Setting up your kitchen can be a drawn out process of finding each individual piece needed, or it can be as simple as looking through commercial kitchen supply websites. For other restaurant-related concerns, we have written out a list of 5 tips for setting up your own restaurant, in the hopes that it eases your setup woes.
Many people don’t understand the difference between a commercial piece of kitchen machinery and one intended for home use, but the importance of buying the correct kind of gear is paramount. Domestic microwaves, for instance, will break down after a fairly short amount of time being used in a commercial setting, because their parts are designed for a lower number of usages before breaking down, and a commercial kitchen will do double or triple the usual number of usages in a household per day.
Working out the design of the inside of the restaurant as well as the outside is highly important, as this is what you display to the customers. Is your restaurant going to be modern in it’s design aspects? Will you implement minimalism to accentuate the dishes? Does your restaurant have a theme? These questions should give you an idea of the vein of thinking you should explore prior to settling on a design. Once you’re ready to go, ensure all decorations tie in with your overall design, and you won’t have any decorative discrepancies that may draw the customer’s eye.

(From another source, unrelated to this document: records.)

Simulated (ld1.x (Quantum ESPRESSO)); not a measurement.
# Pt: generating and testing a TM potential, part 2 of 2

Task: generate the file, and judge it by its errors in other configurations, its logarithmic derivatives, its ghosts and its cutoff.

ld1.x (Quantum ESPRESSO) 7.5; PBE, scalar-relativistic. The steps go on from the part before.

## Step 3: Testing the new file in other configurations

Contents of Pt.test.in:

Your menu can be decided by you, if you wish, and the cuisine should match the overall visual design. If you’re running a steakhouse-style restaurant, it would be an odd choice to have a strictly Vietnamese menu. The menu can also be decided by your head chef, if you decide to hire one. Usually, this is a better option for high-end restaurants, as the chef has complete control over the menu, and a regularly changing menu can bring back regulars time and time again to try the new menu items.
Looking at Locations
Location can make or break a restaurant because higher foot-traffic means higher rent costs, but also higher customer numbers. Try for a restaurant that is on a small side street, so you get the benefit of the foot traffic without the rent costs. If that isn’t an option, there are always pockets of people and shops further away from heavily populated areas, and setting up in one of those might make your restaurant the new “place to go” for the locals of that area.
Finally, who you hire can make or break your restaurant.
Hiring a team of workers who don’t care about their jobs and have no passion for the work isn’t always avoidable, and sometimes risks must be taken to see how a person will turn out as an employee, but specifically hiring “heroes” – workers who are passionate and motivated about their job and, importantly, can motivate others – is a good way to even out a workforce. “Heroes” are hard to come by, but they are a great asset for any restaurant to have on-hand.
These tips can help you on your way to becoming a successful business owner, as long as you do what you feel is right for your business, your employees, and yourself.